Culture, Music, Topman Talks

Here’s Why Josh Vine Is One To Watch

With new musicians popping up everywhere, it takes someone pretty good to stop you in your tracks. Upcoming artist Josh Vine, with his new single The Water, was one of them.

He may have only a handful of released songs, but Josh Vine’s new track The Water is destined to take him to bigger places. Recorded in the acclaimed Abbey Road Studios, Josh has had his head down busy working on his defining sound to bring us music we’re sticking around for.

We caught up with Josh to introduce him, to you, as our one to watch.





Hey, Josh! Why don’t you introduce yourself!

Hey! So, I’m Josh Vine and create indie-rock music, if you like. I have a reverb sound with a bit of rock at times. Right now, I’m doing some gigs and releasing some tracks, but mainly I’ve been doing a bit of a sound- revamp – something a bit ‘heavier’ for my new stuff.

Why music? Why singing?

I mean, I was about 12 and a kid got up in assembly and played the saxophone. I remember thinking, ‘Oh god, that’s so cool’. I started learning the sax, and that was my first instrument. Growing up, I also took loads of music in from my mum and dad – they were always playing music in the car. When I was 15, it was a classic case of teenage angst when a girl broke my heart and I thought, ‘Now I’m going to write my first song’. Since then, that was all I wanted to do.

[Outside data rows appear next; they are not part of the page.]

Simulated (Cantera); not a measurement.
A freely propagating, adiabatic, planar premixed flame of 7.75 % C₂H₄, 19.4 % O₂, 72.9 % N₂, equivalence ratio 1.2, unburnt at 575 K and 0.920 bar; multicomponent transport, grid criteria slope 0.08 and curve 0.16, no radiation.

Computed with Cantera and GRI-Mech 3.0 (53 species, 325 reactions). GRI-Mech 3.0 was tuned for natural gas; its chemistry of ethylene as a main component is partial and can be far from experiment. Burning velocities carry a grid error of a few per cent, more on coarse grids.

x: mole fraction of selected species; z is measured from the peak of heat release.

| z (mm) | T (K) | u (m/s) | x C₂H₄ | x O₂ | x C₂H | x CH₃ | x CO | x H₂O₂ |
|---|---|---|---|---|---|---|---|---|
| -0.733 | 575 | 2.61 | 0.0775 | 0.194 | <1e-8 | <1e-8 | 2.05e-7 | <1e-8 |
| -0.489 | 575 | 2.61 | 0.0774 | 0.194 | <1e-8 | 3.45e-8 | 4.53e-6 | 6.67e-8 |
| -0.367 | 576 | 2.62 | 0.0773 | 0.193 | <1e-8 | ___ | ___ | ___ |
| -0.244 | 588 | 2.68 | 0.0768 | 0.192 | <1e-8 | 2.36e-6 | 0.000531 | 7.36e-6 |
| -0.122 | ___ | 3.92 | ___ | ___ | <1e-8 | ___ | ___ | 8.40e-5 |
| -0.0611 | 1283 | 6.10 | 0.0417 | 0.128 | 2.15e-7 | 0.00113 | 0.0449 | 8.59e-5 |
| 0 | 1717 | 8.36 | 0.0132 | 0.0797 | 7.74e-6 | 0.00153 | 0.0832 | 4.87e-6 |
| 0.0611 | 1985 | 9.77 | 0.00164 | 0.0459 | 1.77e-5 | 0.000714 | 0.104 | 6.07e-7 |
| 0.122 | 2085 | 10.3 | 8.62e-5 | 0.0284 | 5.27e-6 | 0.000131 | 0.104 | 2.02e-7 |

Where are you from? How are you finding London life?

I’m from Telford, west midlands (near Wolverhampton) and I moved to London when I was 18. I love London; it’s my 6th year here. When I first came, I was pretty young and had a lot of growing up to do but after that, I really started to settle. I’ve had a banging time but I do feel like it’s kind of a love-hate relationship. You know, the city is great but I hate that sometimes all you want to do is go and sit in a field to have some space.

We’ve spent all morning listening to your music and we’re getting ALL the vibes! Tell me about your songwriting processes.

Probably three or four years ago I stopped writing so much about ‘heartbreak’ and started writing more about things going on around me – people I know and relationships between friends. Don’t get me wrong, I still have a few heartbreak tracks, but I try to mix it up a bit. I don’t think I have it in me to be original with those tracks; I don’t have a good enough angle to make it something that no one else is already doing better. It’s important to be honest when you’re writing songs.


Photo Credit: Emi O’Connell

Where did you learn to songwrite?

I started by copying the format of other songs that I like  – that’s all I really knew. It was artists like Jeff Buckley and Radiohead that I really looked up to. From that, I guess I just started to develop my own style. When I moved to London, I did a three-year songwriting course which was pretty cool. Then it’s just time and practice.

Your new single The Water is out this week and it’s great. Talk to me about recording it at The Abbey Road Studios.

That was a mental day. We knew someone who was attached to the studios through The Abbey Road Institute that does production courses. I was a bit like a guinea pig, and it was an amazing opportunity – I’d never have been able to afford that otherwise.

Did you know you were going to go in and record The Water?

Yeah, that was always going to be the track – it was my next single release. We got so much done that day between the hours of 9am-6pm. I felt like everyone clicked and it ran so smooth. I’ve been in sessions before where I’ve not felt it or not been up to scratch and the energy in the room feels really mirrors that.

Some people like to compare your voice to other artists (Sam Fender is a big one) – does this frustrate you or is it a compliment?

I’m happy doing my own thing, so I think it’s fine. I do get compared a lot and I guess it can get a little frustrating but to be honest, I’m just going to keep making the kind of music that I’m into and if someone else is doing it then it is what it is – I don’t mind too much. I’m pretty easy going about that kind of stuff and it is a compliment. Also, Sam Fender is a great comparison – he’s wicked. I’ll take it and I’ll roll with it.


Photo Credit: Becky Taylor Gill

Is there anyone you take influence from that people don’t tend to pick up on?

Aside from Radiohead and Jeff Buckley, Paul Weller is another massive one – he’s mine and my dad’s favourite artists. I’m really into Joni Mitchell at the moment. I admire people who stay true to themselves and who carve their own path.

Is there an album on the cards?

Not for the time being, just a collection of singles and hopefully a 5/6 track EP over the next 6 months. It’s really exciting and I’d love to eventually put out a body of work.

And what will you be doing over the next few months?

Gigging as much as possible which I love doing, and working on music. We’re working on a full-band headline show which will hopefully come into play early in 2020. I’m excited!